Sandi Morris’ World-Leading Pole Vault Mark Highlights U.S. Performance In Diamond League
by Todd Kortemeier
Sandi Morris poses after the women's pole vault at the 2022 World Athletics Indoor Championships on March 19, 2022 in Belgrade, Serbia.
Olympic medalist Sandi Morris’ world-leading mark in pole vault highlighted a three-win day for U.S. women at Saturday’s Diamond League event in Birmingham, United Kingdom.
Reigning Olympic champ Valarie Allman also came out on top in women’s discus and two-time Olympic gold medalist Dalilah Muhammad broke the tape first in the women’s 400-meter hurdles. Four other Americans landed on the podium, with Laulauga Tausaga taking third behind Allman in discus, Olympic gold medalist Bryce Deadmon and Kahmari Montgomery finishing second and third, respectively, in the men’s 400-meter and Olympian Bryce Hoppel taking third in the men’s 800.

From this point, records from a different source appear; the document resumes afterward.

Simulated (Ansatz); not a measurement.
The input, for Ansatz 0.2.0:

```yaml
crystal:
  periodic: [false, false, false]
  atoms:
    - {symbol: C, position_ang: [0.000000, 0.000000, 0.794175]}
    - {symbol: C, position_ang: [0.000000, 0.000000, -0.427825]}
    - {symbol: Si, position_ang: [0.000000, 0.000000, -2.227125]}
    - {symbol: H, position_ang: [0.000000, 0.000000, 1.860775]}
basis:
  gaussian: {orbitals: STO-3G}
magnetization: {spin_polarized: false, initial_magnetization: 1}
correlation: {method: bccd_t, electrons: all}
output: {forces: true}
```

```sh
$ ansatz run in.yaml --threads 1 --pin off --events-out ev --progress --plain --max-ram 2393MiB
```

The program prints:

With Tokyo gold medalist Katie Nageotte going out early, her U.S. teammate Morris soared to victory. The American record holder topped the field with a world-leading height of 4.73 meters. Morris’ season best was 4.72.
The first U.S. win of the day went to Allman, who took gold in discus in her Olympic debut last year at the Olympic Games Tokyo 2020. Allman set the pace with her second throw of 67.85 meters. She holds the world lead with a throw of 71.46.
“It felt really good,” Allman said to World Athletics after her event. “I think it always gives you a ton of confidence to know the work you put in the offseason is really going to yield a result.”
Tausaga, a 2019 national champion at the University of Iowa, threw 60.80 meters to finish third.
Muhammad won by more than half a second in the 400-meter hurdles, an event she won at the Olympic Games Rio 2016 and took silver last year in Tokyo. Muhammad also won gold in the 4x400 in Tokyo. Like many U.S. athletes she’s looking forward to having the world championships on home soil in July in Eugene, Oregon.
“My friends and family will get to be there so I think just having them in the stands, seeing a lot more familiar faces cheering me on will just bring an extra level of excitement and adrenaline,” she said afterward to World Athletics.
On the men’s side, Deadmon just edged out Montgomery by .01 seconds for second and Montgomery in turn just eked out third by the same margin over U.S. teammate Vernon Norwood. Deadmon and Norwood were part of the 4x400 team that took gold in Tokyo as well as the mixed 4x400 team that took bronze. Montgomery is a former national champion at the University of Houston.
Rounding out the podium finishes for Team USA was Hoppel in the men’s 800. The Tokyo Olympian set a season best with a time of 1:46.33, breaking his old mark by nearly a second. Hoppel finished 15th in the 800 in Tokyo.
Diamond League action continues stateside next with the Prefontaine Classic at Eugene on May 28.